A video game developer has played the ultimate troll on internet pirates, releasing their own game for free on torrent sites. With a catch.
Developers Greenheart Games released Game Dev Tycoon on PC, Mac and Linux platforms yesterday. The game allows the player to take the role of a video game developer, running the studio to ultimately make as much money as possible.
Patrick Klug, founder of Greenheart Games, knew their latest work would instantly be stolen by pirates and decided to release a cracked version of the game himself, uploading it to torrent sites with friends enlisted to act as seeders.

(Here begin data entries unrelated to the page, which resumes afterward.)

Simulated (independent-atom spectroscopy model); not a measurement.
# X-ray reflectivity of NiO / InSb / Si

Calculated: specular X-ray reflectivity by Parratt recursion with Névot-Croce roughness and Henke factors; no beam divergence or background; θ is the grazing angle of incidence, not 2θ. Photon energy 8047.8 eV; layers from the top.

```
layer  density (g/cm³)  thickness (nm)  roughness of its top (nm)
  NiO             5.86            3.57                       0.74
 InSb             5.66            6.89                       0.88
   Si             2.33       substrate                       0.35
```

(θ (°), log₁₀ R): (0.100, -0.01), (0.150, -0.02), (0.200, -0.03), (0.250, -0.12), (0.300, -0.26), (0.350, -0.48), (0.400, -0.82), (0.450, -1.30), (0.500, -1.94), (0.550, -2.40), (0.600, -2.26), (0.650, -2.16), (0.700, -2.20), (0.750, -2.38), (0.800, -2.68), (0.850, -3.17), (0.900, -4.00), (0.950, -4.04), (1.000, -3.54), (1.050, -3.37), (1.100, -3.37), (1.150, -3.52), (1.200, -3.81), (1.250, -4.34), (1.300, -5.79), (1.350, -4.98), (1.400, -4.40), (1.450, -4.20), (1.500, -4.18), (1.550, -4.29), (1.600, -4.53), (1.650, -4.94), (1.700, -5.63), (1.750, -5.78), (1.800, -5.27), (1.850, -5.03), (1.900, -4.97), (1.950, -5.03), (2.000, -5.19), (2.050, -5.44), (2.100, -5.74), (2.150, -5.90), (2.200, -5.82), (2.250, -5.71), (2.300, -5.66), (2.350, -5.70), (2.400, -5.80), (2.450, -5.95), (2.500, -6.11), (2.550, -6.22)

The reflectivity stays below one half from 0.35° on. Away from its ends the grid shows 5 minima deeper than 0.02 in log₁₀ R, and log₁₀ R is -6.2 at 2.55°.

The cracked version of the game is identical to the paid version, with one interesting difference. As players play through the game, they recieve this message;
Boss, it seems that while many players play our new game, they steal it by downloading a cracked version rather than buying it legally. If players don’t buy the games they like, we will sooner or later go bankrupt.
As the cracked version of the game progresses, the players in-game funds dwindle until their virtual business goes bankrupt, thanks to pirates.
But the fun didn’t end there. People took to the company with complaints about not being able to finish the game because their studio kept going bankrupt. One complaint from someone who downloaded the cracked version without paying ironically wrote;
Whya re there so many people that pirate? It ruins me! I had like [$5 Million] and then people suddenly started pirating everything I made, even if I got really good ratings (that I usually get). Not fair.
Klug was both pleased with his little experiment, but ultimately upset; “As a gamer I laughed out loud: the IRONY!!!” he wrote.
“However, as the developer, who spent over a year creating this game and hasn’t drawn a salary yet, I wanted to cry. Surely, for most of these players, the 8 dollars wouldn’t hurt them but it makes a huge difference to our future!”
Being in control of the cracked version themselves, the developers were able to keep tabs on the install rate. After only one day being on the market, the cracked version was downloaded a whopping 3,104 times, yet only 214 people paid for the genuine version.